APNewsBreak: Judge rejects NCAA concussions deal

The Associated Press

CHICAGO (AP) A federal judge rejected a proposed $75 million head injury settlement with the NCAA as far too broad on Wednesday and ordered both sides to go back to the drawing board.

U.S. District Judge John Lee in Chicago issued a 21-page ruling denying preliminary approval. He did say the deal could be altered to address his concerns, which include the scope of the proposal intended to settle a host of lawsuits accusing the NCAA of failing to protect athletes against head trauma.

"The denial is without prejudice, and the court encourages the parties to continue their settlement discussions in order to address these concerns," Lee wrote.

At an October hearing, Lee raised concerns that contact sport and non-contact sport athletes were covered under the proposal, as were former players going back decades. He said at the time: "The settlement, as it's constituted, includes every athlete for all time. ... Doesn't it make sense to have a more manageable period?"

The NCAA did not immediately respond to a request for comment late Wednesday. A plaintiff's attorney who spent nearly a year negotiating the proposal, Joseph Siprut, said he remained optimistic that a reconstituted settlement will eventual be approved.

"I would view this as a step along the way, but we've had a million steps along the way already. And we'll eventually get there," he said.

Ten lawsuits filed nationwide were consolidated into the one case in Chicago, where the first suit was filed in 2011. The lead plaintiff is Adrian Arrington, a former safety at Eastern Illinois. He said he endured five concussions while playing, some so severe he has said he couldn't recognize his parents afterward.

Under the proposed settlement, NCAA would toughen return-to-play rules for players with concussions. It would also create a $70 million fund to test current and former athletes for brain trauma, and set aside $5 million for research.

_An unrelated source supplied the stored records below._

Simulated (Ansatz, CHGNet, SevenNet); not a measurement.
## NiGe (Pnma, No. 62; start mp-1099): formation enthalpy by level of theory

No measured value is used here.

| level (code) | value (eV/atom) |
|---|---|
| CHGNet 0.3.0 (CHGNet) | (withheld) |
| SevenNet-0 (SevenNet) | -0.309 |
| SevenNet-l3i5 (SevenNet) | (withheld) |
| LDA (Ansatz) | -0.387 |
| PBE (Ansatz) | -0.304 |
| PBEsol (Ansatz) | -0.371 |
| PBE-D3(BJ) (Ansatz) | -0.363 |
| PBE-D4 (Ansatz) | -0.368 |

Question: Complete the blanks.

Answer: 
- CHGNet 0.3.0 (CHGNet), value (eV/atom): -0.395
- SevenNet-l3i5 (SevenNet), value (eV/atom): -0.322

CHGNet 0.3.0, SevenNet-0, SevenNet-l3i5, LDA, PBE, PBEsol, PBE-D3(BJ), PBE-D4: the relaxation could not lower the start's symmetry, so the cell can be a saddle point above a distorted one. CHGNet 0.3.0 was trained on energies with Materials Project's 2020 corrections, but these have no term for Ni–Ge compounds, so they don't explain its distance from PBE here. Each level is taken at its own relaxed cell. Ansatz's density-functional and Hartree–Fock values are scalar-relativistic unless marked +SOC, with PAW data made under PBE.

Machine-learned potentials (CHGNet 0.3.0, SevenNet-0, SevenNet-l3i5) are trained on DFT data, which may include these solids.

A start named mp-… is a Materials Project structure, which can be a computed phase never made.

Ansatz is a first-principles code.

The number of athletes who may require testing to learn if they suffered long-term damage runs into the tens of thousands, the plaintiffs have said in filings. They cited NCAA figures that from 2004 to 2009 alone, 29,225 athletes suffered concussions.

At earlier hearing, Lee has also questioned the most contentious provision of the settlement: Severely concussed athletes would forfeit all rights to sue the NCAA as a group for a single, blockbuster damages payout. They could still sue, but only as individuals.